Two continuous, strictly decreasing, concave functions can intersect at most once?

Question

Suppose we have $f:R^{++} \rightarrow R$ and $g:R^{++} \rightarrow R$ s.t. both f and g are continuous functions. Further $f'(x)<0,g'(x)<0$ and $f''(x)>0,g''(x)>0$ for all x in their domains. Finally, f and g both tend towards infinity as x goes to 0 and both tend towards -infinity when x is large. My intuition is that f and g can cross at most once. However, I am having trouble ruling out the possibility that they cross twice. Any help would be greatly appreciated!

Answer 1

This can totally happen. You could start with such a function $f$ and then let $g$ be $f$ modified by very gentle oscillations, so gentle that they don't change the sign of the first or second derivative.
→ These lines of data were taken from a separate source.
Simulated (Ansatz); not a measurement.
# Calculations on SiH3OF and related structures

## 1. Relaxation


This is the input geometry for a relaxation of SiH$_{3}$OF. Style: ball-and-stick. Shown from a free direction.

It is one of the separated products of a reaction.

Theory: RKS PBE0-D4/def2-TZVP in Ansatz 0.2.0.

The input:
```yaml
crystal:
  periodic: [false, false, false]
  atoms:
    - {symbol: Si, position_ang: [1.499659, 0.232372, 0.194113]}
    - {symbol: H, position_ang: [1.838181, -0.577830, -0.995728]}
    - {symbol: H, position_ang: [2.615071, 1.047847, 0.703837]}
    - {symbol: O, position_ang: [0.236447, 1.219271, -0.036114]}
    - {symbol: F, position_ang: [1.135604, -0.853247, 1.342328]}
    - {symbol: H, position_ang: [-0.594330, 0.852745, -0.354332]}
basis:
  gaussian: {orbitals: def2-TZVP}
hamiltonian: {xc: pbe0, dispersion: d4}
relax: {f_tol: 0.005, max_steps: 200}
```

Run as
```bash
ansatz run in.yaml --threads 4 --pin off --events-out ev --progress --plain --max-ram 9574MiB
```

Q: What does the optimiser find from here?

For instance, consider $f(x)=-\log x$ and $g(x)=-\log x+C\frac{\sin x}{1+x^3}$ for some constant $C>0$. We have $f'(x)=-1/x<0$ and $f''(x)=1/x^2>0$ for all $x>0$. The first and second derivative of $\frac{\sin x}{1+x^3}$ are nasty but it is easy to see that they are both bounded in absolute value by a constant multiple of $\frac{1}{1+x^3}$. If we choose $C$ small enough, then, this will not be enough to change the sign of $f'(x)$ or $f''(x)$, so $g'(x)$ is still negative and $g''(x)$ is still positive.

So, $f$ and $g$ satisfy your conditions. However, they cross infinitely many times, at every integer multiple of $\pi$.